We release (1) the images that belong to the slices we showed to users, and (2) information about users' hypotheses corresponding to these slices.

Slices shown to users

Each CSV file in the slices folder details which images in the MS-COCO dataset belonged to each slice that we showed users in our study.

  • Each row corresponds to an image belonging to our custom "test" split of MS-COCO (on which we ran the slice discovery algorithms).
    • The row will have a value of -1 for slice columns where it is not one of the top-20 images in the slice.
    • If an image does belong to a slice, then its slice column value will be set to a non-negative integer denoting its representativeness ranking in the slice (with value 0 being the "most representative").

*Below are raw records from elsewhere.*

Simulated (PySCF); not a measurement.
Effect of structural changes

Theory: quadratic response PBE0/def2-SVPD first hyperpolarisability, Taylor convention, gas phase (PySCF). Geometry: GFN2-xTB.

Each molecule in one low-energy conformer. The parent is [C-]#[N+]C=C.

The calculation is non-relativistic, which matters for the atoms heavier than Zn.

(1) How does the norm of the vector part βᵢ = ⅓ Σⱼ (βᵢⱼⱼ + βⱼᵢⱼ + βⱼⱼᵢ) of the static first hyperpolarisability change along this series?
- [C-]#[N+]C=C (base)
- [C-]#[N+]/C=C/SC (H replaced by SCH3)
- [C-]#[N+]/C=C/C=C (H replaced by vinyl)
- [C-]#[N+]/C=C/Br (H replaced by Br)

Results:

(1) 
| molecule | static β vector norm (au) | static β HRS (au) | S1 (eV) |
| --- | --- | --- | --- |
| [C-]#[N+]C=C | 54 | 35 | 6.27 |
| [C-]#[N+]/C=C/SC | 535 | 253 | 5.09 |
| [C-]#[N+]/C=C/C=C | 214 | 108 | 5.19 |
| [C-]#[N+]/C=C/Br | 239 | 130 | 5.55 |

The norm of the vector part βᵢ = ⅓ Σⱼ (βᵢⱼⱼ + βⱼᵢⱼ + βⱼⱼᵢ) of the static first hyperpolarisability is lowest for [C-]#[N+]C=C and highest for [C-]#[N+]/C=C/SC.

The explore_slices notebook shows an example of how to read these CSV files, and visualize the images belonging to each slice.

Users' hypotheses

The user_hypotheses.csv spreadsheet contains the 180 total user hypotheses (created by 15 different users). 60 total unique slices were shown to 3 users, who each wrote down a different hypothesis corresponding to the slice (one hypothesis = one row).

Columns:

  • user_id is the unique ID of the user.
  • algorithm_condition is the algorithm condition (domino, ps (PlaneSpot), or baseline) for the slice shown to the user.
  • slice_no denotes which slice was shown to the user (where the slice IDs are consistent with those in the slices spreadsheets).
  • class_idx denotes the MS-COCO 2017 class that was. See our class-to-readable object name map here.
  • user_hypothesis contains the users' hypothesis. As described in the paper, the research team made slight modifications to the text that users wrote down (e.g., adding the phrase, "a photo of...") to use a consistent set of prompts for text-to-image retrieval (as part of hypothesis validation).
  • user_selected_fids contains the COCO 2017 numeric file IDs for the images that the user selected as matching their hypothesis, from the set of 20 images in the slice that they were shown.
  • contrastively_labeled_fids contains the COCO 2017 file IDs for the images that the research team obtained for hypothesis validation using a contrastive retrieval strategy (detailed in paper Appendix B). The file IDs in this list only include those that the researchers manually validated did "match" the hypothesis (see the labeling guide for further clarification).
  • individually_labeled_fids contains the COCO 2017 file IDs for the images that the research team obtained for hypothesis validation using an unmodified retrieval strategy, e.g., ranking images using their CLIP similarity score to the hypothesis text description only (detailed in paper Appendix B). Like above, the file IDs in this list only include those that the researchers manually validated did "match" the hypothesis.

Hypothesis labeling guide

See this spreadsheet for the criteria our research team used to determine whether an image matched each hypothesis text description.

Code

  • demo.ipynb shows how to use code that (1) creates a custom train-validation-test split of MS-COCO, (2) trains a model using this custom split, (3) runs each of the three slice discovery algorithms to compute slices, and (4) uses CLIP to retrieve the most similar images to a text description prompt (for hypothesis validation).
  • explore_slices.ipynb has demonstrations of how to work with our study data we've provided, e.g., how to load and process the spreadsheets in slices. It can be used to explore the slices that we showed users, and their corresponding hypotheses.